New South China Mall, Dongguan — The World’s Largest, Long Empty
When the New South China Mall opened in 2005 in the manufacturing city of Dongguan, in China’s Pearl River Delta, it claimed a superlative few shopping centers ever attempt — the largest mall on Earth by gross leasable area. Spread across a total area of roughly 892,000 square meters, with almost 660,000 square meters of leasable space and room for as many as 2,350 retail units, it dwarfed almost every comparable development in the world. Its developer wrapped the colossus in spectacle: seven zones themed on global cities and regions — Amsterdam, Paris, Rome, Venice, Egypt, the Caribbean and California — together with a 25-meter replica Arc de Triomphe, a copy of St. Mark’s bell tower, a 2.1-kilometer canal plied by gondolas, and an amusement park with a roller coaster. The bet was that Dongguan, one of the densest concentrations of factories on the planet, would supply a torrent of shoppers to match the scale.
The torrent never came. Within a few years of opening the mall had become the global emblem of the ‘dead mall’ — by 2008 more than 99% of its stores reportedly sat empty, and journalists and documentary crews filmed echoing corridors, shuttered storefronts and idle fairground rides. The problem was not the building’s grandeur but its placement and its market: it had been raised on former farmland on the urban fringe, poorly connected to the city center and to mass transit, and although it had been pitched at affluent shoppers from nearby Guangzhou and Shenzhen, its actual surroundings were dominated by low-wage migrant factory workers who lacked both the disposable income and the leisure habits the project’s economics assumed.
The mall’s fortunes turned only after a change of ownership and direction. Control passed to the Founder Group, a division of Peking University, and a long process of renovation and rebranding — accelerating around 2015 and again from 2019 — repositioned the complex away from high-end retail toward family entertainment, food, services and experience-driven attractions. CNN reported in 2015 that large sections were filling with shops, restaurants and entertainment venues, and by 2020 China Times put occupancy at around 91%, with management projecting close to 98% the following year. The transformation made the New South China Mall one of the most-cited examples of a ‘dead mall’ that came back to life.

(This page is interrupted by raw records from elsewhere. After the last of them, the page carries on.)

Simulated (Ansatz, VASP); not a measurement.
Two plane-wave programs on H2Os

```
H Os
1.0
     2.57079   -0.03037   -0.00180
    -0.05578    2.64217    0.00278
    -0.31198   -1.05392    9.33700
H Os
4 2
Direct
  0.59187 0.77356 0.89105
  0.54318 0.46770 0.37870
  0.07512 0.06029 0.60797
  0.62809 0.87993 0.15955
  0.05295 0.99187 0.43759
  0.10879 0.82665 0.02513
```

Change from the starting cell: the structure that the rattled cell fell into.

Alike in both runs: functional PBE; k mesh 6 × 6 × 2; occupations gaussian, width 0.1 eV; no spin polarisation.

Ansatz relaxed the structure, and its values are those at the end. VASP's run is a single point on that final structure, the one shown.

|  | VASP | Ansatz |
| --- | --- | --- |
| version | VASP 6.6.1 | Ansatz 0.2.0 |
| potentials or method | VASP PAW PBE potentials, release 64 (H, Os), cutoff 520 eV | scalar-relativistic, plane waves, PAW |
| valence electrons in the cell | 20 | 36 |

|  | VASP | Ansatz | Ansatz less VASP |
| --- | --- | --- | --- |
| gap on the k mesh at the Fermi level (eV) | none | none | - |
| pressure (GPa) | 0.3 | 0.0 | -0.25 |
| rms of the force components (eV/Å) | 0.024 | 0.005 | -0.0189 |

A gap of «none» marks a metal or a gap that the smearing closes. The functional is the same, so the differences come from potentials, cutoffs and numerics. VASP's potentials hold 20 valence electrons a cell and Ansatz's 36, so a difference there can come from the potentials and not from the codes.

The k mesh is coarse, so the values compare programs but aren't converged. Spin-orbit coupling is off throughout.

Yet the revival is partial rather than total. Footage and reporting from 2024 continued to show large vacant areas, particularly on upper floors, even as ground-level retail thrived — a gap that has led some observers to question management’s headline occupancy figures. The mall today functions as a busy, if uneven, regional destination: a working monument to both the perils of building far ahead of demand and the possibility, under the right operator and the right macroeconomic tailwinds, of eventually filling even the world’s most famous empty mall.